This post is part of the On the Margin blog.
Is it any coincidence that the two biggest restaurant companies in the world are both in the process of strategic evaluations? No.
McDonald’s Corp. last week acknowledged that it is nearing a decision on what, if anything, to do about its real estate. Not long thereafter, Yum Brands said it was nearing a decision on its organizational structure, and placed the activist investor Keith Meister on its board.
Activist investors, and plenty of non-activist investors, are no fans of complexity. The more complex an organization, the more investors want them to simplify.
Both McDonald’s and Yum are big companies with complex structures, albeit in different ways. To investors, these complex structures hide valuable assets that could be spun off.
McDonald’s is the world’s largest restaurant chain. It also operates a complicated franchise business in which it controls the real estate on which its franchisees operate. It owns or leases the buildings, land or some combination thereof, and then leases that to its franchisees. Very few companies have a similar structure.
Investors have wanted McDonald’s to spin off this operation for years. The argument: McDonald’s stock trades like a restaurant. But its real value is in real estate. By spinning off that real estate, investors would receive value for both the restaurant and that real estate.
Yum Brands is also complicated. It operates three separate concepts, KFC, Pizza Hut and Taco Bell. It is franchised in most of the world. But in China, those restaurants are mostly company owned. And the brands in China are organized under a single company division.
The company gets most of its sales and profits from those Chinese restaurants. And so Yum’s stock trades based almost entirely on what happens in that country — which, in the past couple of years, has operated like a really fast and very bumpy roller coaster.
So investors want Yum to reorganize and simplify those operations. Activists, including Meister, have said they want the China business spun off and be a master franchisee of Yum and its three brands. That way, investors would get the benefit of the mostly franchised business (Yum) and the store operations in a fast-growing Chinese economy (Yum China).
Both situations are different. It likely would be much easier for Yum to spin off China than it would for McDonald’s to spin off its real estate — which would require the company to almost completely overhaul its culture in the process.
None of this is to say that spinoffs in either case would be a good idea. Critics have long charged that activist and other investors are too focused on short-term gains at the cost of long-term benefits. Some analysts in the Yum case in particular argue that spinning off China now would be a bad idea because the operations are struggling and would have a low value. And I predicted some time ago that McDonald’s wouldn’t ever spin off its real estate.
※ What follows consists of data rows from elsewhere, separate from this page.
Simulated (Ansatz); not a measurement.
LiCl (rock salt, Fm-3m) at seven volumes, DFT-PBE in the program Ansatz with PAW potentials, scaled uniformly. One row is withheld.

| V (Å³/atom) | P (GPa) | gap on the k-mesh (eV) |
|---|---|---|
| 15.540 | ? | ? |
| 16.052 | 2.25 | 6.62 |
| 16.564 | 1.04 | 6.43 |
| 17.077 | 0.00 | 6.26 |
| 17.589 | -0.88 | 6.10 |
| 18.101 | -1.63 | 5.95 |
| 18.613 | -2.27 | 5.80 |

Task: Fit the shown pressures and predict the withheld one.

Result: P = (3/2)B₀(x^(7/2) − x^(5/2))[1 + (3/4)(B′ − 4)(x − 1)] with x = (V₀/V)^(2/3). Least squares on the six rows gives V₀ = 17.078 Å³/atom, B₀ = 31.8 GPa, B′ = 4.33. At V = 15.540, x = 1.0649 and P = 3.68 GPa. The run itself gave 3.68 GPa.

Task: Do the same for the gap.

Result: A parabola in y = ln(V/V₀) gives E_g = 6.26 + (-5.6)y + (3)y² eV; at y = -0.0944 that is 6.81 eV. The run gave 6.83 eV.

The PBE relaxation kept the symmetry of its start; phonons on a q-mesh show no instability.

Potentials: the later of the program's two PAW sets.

Yet they both represent the current reality facing publicly traded restaurant chains, even giant ones. Companies that start to show weakness leave themselves vulnerable to investors who want them to simplify their operations.
There are real downsides to companies and their board members that ignore such requests: Darden Restaurants last year ignored demands that the company spin off real estate and/or split into two or more organizations. It opted instead to sell Red Lobster. Investors subsequently replaced every board member.